The Last Empty Places, about the blank spots on the American map, by Peter Stark
THE LAST EMPTY PLACES
A Past and Present Journey Through the Blank Spots on the American Map
By Peter Stark
Ballantine. 352 pp. $26
As a travel writer, I have spent years crisscrossing the globe in search of the fabulous, the rare and the exotic. Mine has been a life-long quest for the bizarre, and my rule of thumb has been "If it ain't crazy as hell, leave it out." But time and travel are great levelers. Hack through a few jungles, stagger across three or four deserts, climb some mountains, sleep in yurts and tents and at least one wretched west African brothel, and you begin to crave something else. Something new. It's a deep-down craving, the kind pregnant women get when they feel they have to chew on dirt. It's almost primeval . . . the craving for the ordinary. It's a desire that is satisfied by Peter Stark's new book, "The Last Empty Places."
Stark is a writer and a journalist who grew up in an old log cabin in the Wisconsin woods. After 40 years of traveling the world and writing about what he has seen, it seems right and proper that he turn his attention to his homeland. From the start of his book, there's a sense that it's about coming home, Stark reacquainting himself with a blissful childhood, while somehow pitting himself against urban sprawl and the claustrophobic suffocation of the virtual world. He practices gentle observation the low-tech way.

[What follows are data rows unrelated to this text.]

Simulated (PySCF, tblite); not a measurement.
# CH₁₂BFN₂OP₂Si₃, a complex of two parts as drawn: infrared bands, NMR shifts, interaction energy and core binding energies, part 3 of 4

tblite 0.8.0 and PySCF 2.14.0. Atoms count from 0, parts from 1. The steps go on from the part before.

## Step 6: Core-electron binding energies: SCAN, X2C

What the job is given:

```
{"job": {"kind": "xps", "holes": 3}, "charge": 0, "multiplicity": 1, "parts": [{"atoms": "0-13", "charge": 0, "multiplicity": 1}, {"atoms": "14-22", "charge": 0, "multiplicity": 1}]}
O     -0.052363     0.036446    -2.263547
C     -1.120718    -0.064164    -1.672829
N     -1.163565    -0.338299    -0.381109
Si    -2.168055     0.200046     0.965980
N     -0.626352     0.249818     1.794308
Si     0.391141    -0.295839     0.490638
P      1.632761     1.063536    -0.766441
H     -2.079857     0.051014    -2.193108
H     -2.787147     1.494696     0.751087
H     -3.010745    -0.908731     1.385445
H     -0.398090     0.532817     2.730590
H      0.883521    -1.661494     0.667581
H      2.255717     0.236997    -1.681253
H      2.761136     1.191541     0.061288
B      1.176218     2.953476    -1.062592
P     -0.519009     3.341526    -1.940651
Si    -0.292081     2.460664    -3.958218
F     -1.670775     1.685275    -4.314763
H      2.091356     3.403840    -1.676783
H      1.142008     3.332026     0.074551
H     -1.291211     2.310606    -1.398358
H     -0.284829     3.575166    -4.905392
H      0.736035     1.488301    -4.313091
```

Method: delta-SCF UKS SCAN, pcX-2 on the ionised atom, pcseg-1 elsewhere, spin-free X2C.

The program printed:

Yet the book does begin with some high-tech thinking. Taking advice from a friend, Stark got himself a copy of the "Nighttime Map of the United States," a satellite shot showing population densities by electric lights across the country. Cross-referencing this with his Rand McNally road map, he plotted key target zones, areas of emptiness that somehow sang out to him. Uninterested in national parks (or in Alaska), Stark was more concerned with the realm of the pioneers, the American naturalists and thinkers who influenced his life: men like Thoreau, Emerson and that Scottish-born champion of the wilderness, John Muir. Over the next two-and-a-half years, Stark roamed and roamed, lured by the blank gaps in northern Maine and western Pennsylvania, in southeastern Oregon and the New Mexican desert.
To someone who grew up largely in Europe -- which is full to the point of bursting with people, towns and cities -- there's something deliciously refreshing about rambling through the United States in search of emptiness. I often find myself imagining that it, too, will be somehow overloaded. But it isn't. The United States is a vast, mesmerizing canvas of nature, a land that in many ways is as untamed now as it was in the times of the pioneers. It's just a matter of going in search of it.
I must admit that, when I read that Stark was dragging his wife and two kids along, at least part of the way, I raised one eyebrow and then the other. "Sounds like a travel writer trying to sell us a family vacation," I said to myself. But after pushing my way through the prologue (oh, how I dislike prologues), I found myself in the warm, wonderful underbelly of Peter Stark's world. It's a realm of considerable erudition, one that's observed with a reporter's eye for detail -- a reporter of the old school, who knows never to waste a syllable, let alone a word. There's plenty of history, the kind that's nailed firmly to places and the people he encounters. There's delicious description, too, such as that of a tiny Oregon village called Fields, "It had that oasis look to it -- a distant, yellow-green island of cottonwood trees and a huge brownish valley rimmed by dry mountains."
But the most touching thing about this book is the way Stark detours us away from the world we've all been sold -- the shopping malls and the theme parks, the gridlock, the cities and the desperate homogeneity of it all. With irresistible charm he reminds us that America is still a wild and vibrant miscellany of nature, a one-of-a-kind place.
With time I can imagine "The Last Empty Places" becoming required reading in schools. And I hope it does. It's a book that the early American naturalists and the pioneers before them would be proud of, one that carves through the smoke screen of mass culture, reminding us of the true essence of America.
Tahir Shah is the author of "The Caliph's House" and "In Arabian Nights." He lives in Casablanca.